Original poster: syd <tesla@xxxxxxxxxxxxxxx>

Hello Gerry,

The introduction of an air gap reduces the effective permeability of the core, which in turn decreases the magnetic flux density (B). B needs to remain below the saturation point for the core material you are using, typically 1.6 tesla for grain oriented silicon steel (common in transformers). In a current driven winding, such as in a ballast inductor, the volts per turn isn't so important; what IS important is the current, the number of turns, the magnetic path length, and the permeability of the core.

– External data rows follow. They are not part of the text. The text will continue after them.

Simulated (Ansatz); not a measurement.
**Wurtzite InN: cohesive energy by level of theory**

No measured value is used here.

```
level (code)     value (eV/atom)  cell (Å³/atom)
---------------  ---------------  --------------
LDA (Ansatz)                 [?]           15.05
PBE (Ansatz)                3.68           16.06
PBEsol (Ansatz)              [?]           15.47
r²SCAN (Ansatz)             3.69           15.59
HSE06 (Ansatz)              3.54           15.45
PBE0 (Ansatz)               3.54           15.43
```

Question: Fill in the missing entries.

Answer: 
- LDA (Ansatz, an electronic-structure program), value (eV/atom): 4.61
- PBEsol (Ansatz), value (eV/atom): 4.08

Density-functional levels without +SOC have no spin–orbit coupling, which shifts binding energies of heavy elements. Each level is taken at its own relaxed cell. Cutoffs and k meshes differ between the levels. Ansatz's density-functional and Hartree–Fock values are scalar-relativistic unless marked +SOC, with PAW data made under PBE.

If you're buying the steel laminations from a supplier then you'll have access to their specs for magnetic path length and permeability for a given core. E/I cores are the best because you can very accurately introduce an air gap with a spacer and bolt the whole thing together. If you're using a 'found' core such as from a transformer, then you can roughly measure the magnetic path length. In an E/I core there are two paths, both go through the center and then circle around the shells. Add both of those together and you have the total magnetic path length for that core in meters.

Next you need to determine the core's relative permeability. If you have no data on it, and it is a laminated steel core, then this figure might be around 40,000. That is to say, 40,000 times more permeable to a magnetic field than a vacuum. This would be the permeability of the core with NO air gap. For an example, in the ballast inductors that I'm using in CAUAC, without an air gap they would saturate with only one turn! Adding in a few millimeters of air in the magnetic path length decreases the effective permeability by perhaps 300 times.

Effective permeability = relative permeability/(1+ (relative permeability x length of gap/total magnetic path))

(and in an E/I core the gap length will be twice the spacer thickness since the magnetic path crosses the spacer twice.)

B = permeability of a vacuum x effective permeability x H tesla
(permeability of a vacuum is: 1.257 E -06)

H = amperes per meter (which is ampere turns divided by magnetic path length)

And ampere turns are simply the current in the winding times the number of turns.

Suffice to say, almost every parameter affects every other parameter and you end up with a balancing act (kind of like tesla coil design!). You need heavy enough wire to keep it from melting the insulation, and you can only fit so many turns in the window space of the core. When you decrease the effective permeability of the core, it's going to take more windings to give you the target inductance, which in turn will increase H. BUT! Fortunately the inductance increases as the square of the turns, whereas H increases linearly. Theoretically you could build such an inductor without an air gap if the magnetic path length were enormous.

The cross sectional area of the core is indirectly important. Since the total flux of the core in webers = B x cross sectional area of the core, and since this affects the inductance, then all other factors being the same, increasing the cross sectional area of the core increases inductance allowing one to use fewer windings which will in turn decrease H.

Yes. Air gaps are good in ballast inductors. Hope that wasn't unnecessarily obfuscatory.

syd klinge

p.s. I have new photos and video up on my web site of CAUAC's trip to Australia. http://www.playahearth.com





Tesla list wrote:

Original poster: "Gerald  Reynolds" <gerryreynolds@xxxxxxxxxxxxx>

Hi Steve,

Could you elaborate a little more on the lack of an air gap. It seems to me that once you set the volts per turn and the cross sectional area of the core, that deterimines the margin from saturation. If one then eliminates the air gap, all that changes is the inductance goes up and the ballast current goes down. Im thinking the reason for an air gap has to do with the effective BH curve and the resulting core losses. Would this be correct??

Gerry R

Original poster: Steve Conner <steve@xxxxxxxxxxxx>

Ballast inductors without air gaps are no good whatever the core material. The one exception being iron powder which has a "distributed air gap". So you will see iron powder toroids used as filter chokes in DC power supplies and the like.